Spark Parallel Export from Databases to Object Storage using OCI Data Integration

In this blog we will look at leveraging the OCI Dataflow application from this post here from within OCI Data Integration, this application supports parallel export from databases into partitioned data in Object Storage using Apache Spark. We will see how you can use the task in OCI Data Integration to orchestrate in a data pipeline or schedule on a recurring basis.

After the OCI Dataflow application has been created, create a task in OCI Data Integration;

Create an OCI Data Flow task.

You can define a name and description for the task, then select the OCI Data Flow application you have created by selecting the Edit button.

Define the name, description and the application to run.

In the dialog for selecting the OCI Data Flow application select the compartment where your application resides and then select the application.

Select the OCI Data Flow application

You can configure the parameters for the application this includes the shape for the driver and executor, the number of executors — there are also parameters for enabling auto scaling in the Spark configuration.

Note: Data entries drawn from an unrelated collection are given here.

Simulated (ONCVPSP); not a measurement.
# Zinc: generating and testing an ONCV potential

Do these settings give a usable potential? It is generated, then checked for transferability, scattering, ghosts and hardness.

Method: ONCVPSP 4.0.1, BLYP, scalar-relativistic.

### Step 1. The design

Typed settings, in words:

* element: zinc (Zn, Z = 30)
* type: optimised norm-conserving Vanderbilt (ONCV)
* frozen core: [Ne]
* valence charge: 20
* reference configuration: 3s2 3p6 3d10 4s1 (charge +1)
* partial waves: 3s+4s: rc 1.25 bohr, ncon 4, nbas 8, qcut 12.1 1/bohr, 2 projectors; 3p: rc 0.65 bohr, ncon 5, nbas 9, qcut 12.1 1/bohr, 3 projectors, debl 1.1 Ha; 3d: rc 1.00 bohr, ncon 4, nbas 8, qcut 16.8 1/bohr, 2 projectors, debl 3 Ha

In the arguments list you can specify all of the information for the application you have published previously.

In OCI Data Integration in this arguments property you will have to specify these values with comma delimiters as follows.

The comma is needed, the information tool tip has details, its useful to add a parameter for this property also, then you can run the task for all different inputs and outputs — Arguments that will be used to invoke the main class. Define parameters using Spark shell syntax. To pass multiple arguments use comma for separating the arguments.

You can also specify Spark configuration properties such as spark.sql.files.maxRecordsPerFile (see documentation here). This is useful if you are producing data for some downstream system that cannot handle large files.

In addition, if you want to enable auto scaling, define the properties with the values you required (the properties beginning with spark.dynamicAllocation and spark.dataflow);

Of course as the post mentioned you can also specify partitioning in formation for the target in the Arguments value— then you can partition by a value such as a date for example rather than purely by size.

With that, our task is defined! We need to ensure that the workspace resource policy has access to our OCI Dataflow application. See the policies in the OCI Data Integration documentation here. When the policies are defined you should be able to successfully execute, schedule and orchestrate your task.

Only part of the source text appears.